Path to success

Why do people like to talk so much about how tough they’ve had it?   As though somehow it makes them a better person?  As though working in a dead-end job, or better yet, two dead-end jobs just to make ends meet, or being thoroughly unhappy in a career is some sort of badge of honor?

Surprisingly this comes up a lot when people question unschooling, or are giving reasons why kids need to be in school.    Basically it boils down to them saying, “Kids need to know that the world is a hard and unforgiving place.  Not everything will go their way and they’d best get used to it.”

I hate that way of thinking.

First, school is not ‘the world’.   Second, I don’t need to spend time in a prison to know that it is a tough place in which to survive.   Third, I don’t believe life needs to be an endless struggle.   Difficulties will arise in all our lives, but it is how we handle them that counts.   It is my opinion that people who’ve been loved, encouraged, respected and who are self-educated are better equipped to handle any adversity than are those who’ve been beaten down, humilated and made wrong since childhood.
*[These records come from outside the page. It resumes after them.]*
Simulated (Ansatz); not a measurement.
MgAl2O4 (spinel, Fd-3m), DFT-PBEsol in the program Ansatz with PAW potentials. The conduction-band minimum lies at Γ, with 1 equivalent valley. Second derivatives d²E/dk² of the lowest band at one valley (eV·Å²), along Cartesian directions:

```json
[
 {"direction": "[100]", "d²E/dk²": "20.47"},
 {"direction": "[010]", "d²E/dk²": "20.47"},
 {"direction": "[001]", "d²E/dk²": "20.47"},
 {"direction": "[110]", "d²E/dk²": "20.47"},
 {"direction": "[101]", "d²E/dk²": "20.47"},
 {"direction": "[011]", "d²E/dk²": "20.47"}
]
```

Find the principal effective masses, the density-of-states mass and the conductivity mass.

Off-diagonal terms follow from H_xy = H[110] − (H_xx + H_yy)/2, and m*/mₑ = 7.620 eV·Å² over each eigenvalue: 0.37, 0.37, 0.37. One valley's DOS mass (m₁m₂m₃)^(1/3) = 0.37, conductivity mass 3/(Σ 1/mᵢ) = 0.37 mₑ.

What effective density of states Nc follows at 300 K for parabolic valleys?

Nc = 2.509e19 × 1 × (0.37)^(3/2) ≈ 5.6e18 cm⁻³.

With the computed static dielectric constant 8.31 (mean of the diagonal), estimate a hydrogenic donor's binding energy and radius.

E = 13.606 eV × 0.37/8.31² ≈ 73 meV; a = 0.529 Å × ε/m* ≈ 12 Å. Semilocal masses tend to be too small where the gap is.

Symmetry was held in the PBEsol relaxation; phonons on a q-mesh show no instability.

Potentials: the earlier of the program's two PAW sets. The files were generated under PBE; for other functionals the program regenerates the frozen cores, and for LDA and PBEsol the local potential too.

When someone asks me what Ben does all day, I tell them he plays a lot.   He builds, he imagines, he sings (all the time) and he laughs.   Learning?  Of course.  Adversity?  Not so much.   No bullies, no homework, no one telling him he “needs to know” stuff in order to succeed.  He succeeds a lot in his life, and I think it will continue.   When he builds he does not get discouraged when something doesn’t work the first time.  He just tries again.  He can do this because he is not afraid of mistakes.    He doesn’t think a first try failure marks him as ‘lesser’.   He is persistent and confident as only someone who hasn’t been told time and again that they’re wrong can be.

Maybe I’m way off base, but I think this is going to serve him well, even when he’s grown and living in the “real world”.